Cadet BC prepares for Air Force officer path
A LESSON IN PERSEVERANCE: Cadet Battalion Commander Poythress, Class of 2015
On May 9, college sophomore David Poythress of Leeds, Ala., received his degree from Marion Military Institute (MMI), a milestone marker on his long path to joining the U.S. Air Force. A home-schooled, Oxford Christian Academy 2013 graduate, Cadet Poythress began his journey to join the Air Force by enrolling at MMI as a Service Academy Program self-prep cadet—a back-up plan after being turned down by the Air Force Academy as a high school candidate. Despite the hardship of the initial denial, Poythress showed up at MMI with a dedication that stood out immediately. “You’ve got to continue to take things seriously even when you are disappointed,” said Poythress. “I wanted to finish what I had started.”
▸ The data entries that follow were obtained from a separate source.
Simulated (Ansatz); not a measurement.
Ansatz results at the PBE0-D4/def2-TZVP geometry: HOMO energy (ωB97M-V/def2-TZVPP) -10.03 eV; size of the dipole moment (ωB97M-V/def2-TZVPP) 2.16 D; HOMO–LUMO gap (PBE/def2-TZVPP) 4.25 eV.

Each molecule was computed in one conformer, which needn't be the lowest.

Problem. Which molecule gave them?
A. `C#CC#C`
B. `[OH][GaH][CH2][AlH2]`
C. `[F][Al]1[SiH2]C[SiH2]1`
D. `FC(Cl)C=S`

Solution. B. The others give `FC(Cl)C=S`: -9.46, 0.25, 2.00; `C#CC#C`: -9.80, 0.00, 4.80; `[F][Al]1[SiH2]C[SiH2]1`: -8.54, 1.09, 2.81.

Poythress, very quickly rose to the top of several leadership positions at MMI, carrying a maturity and composure that stood out amongst his peers from the beginning. He was elected a Company Commander his freshman year at MMI and rose to the highest cadet rank of Battalion Commander his sophomore year. He received the TAC Officer’s Exemplary Leadership Award, the Commandant of Cadets Citizenship Award, the John Hunt Morgan Leadership Award, the Wilkerson Award, and the Honor Company of the Battalion award. Academically, he excelled as well. He was on the President’s List for two semesters, he was a member of the Phi Theta Kappa Honor Society, was a peer tutor, and had a GPA of a 4.0.
All of these awards and accolades are above and beyond what most cadets achieve while at MMI, and all of these achievements were forged in the face of disappointment. After Poythress’ first year at MMI, he again applied to the Air Force Academy and felt confident with his outstanding resume that this time he would succeed. But again, he was faced with the disappointment of a rejection letter. Instead of shifting his goals and turning away from his path towards the Air Force, Poythress found the silver lining—that the Academy did not have to be his sole route to becoming an Air Force officer. Through MMI’s self-prep program, Poythress realized he already had two years of Air Force ROTC under his belt. Many cadets that have traveled this road have turned away, deciding that two rejections were enough. But Poythress saw the set-ups more so as stepping stones. He embraced the military environment, leaning on his peers all while supporting them in reaching their own goals, many of whom were Air Force Academy bound. But for Poythress, that wasn’t a tough pill to swallow:
I wanted to get on with my life, and so I decided to put 100% of my effort into getting a field training slot, which is a prerequisite to continuing with Air Force ROTC. And so I decided to focus all of my energy on that and basically put all of my eggs in the basket of AFROTC, and that ended up paying off. I’ll commission a year before the sponsored Academy cadets that I was here with. Which is cool.
Poythress leaves MMI with a firm grasp on the value of persevering despite set-backs, a skill that will no doubt serve him well as he heads to Maxwell Air Force base at Camp Shelby, Miss., to go through 27 days of intense and physical field training. Upon completion, Poythress will continue on as an officer-in-training at the University of Alabama for the next two years.
Poythress credits his upbringing, his leadership training in the Boy Scouts, and the environment of MMI as the paramount factors in getting him into a position to capitalize on the opportunities provided. “Everyone [at MMI] showed up with the attitude of ‘now, I’ve got to earn it,’” said Poythress. “They were all motivated, willing to help each other; those are some of the strongest bonds, the most motivated and dedicated people you will ever find.”
With that strong foundation, Poythress hopes to succeed in his military training and begin a lifelong career in the U.S. Air Force.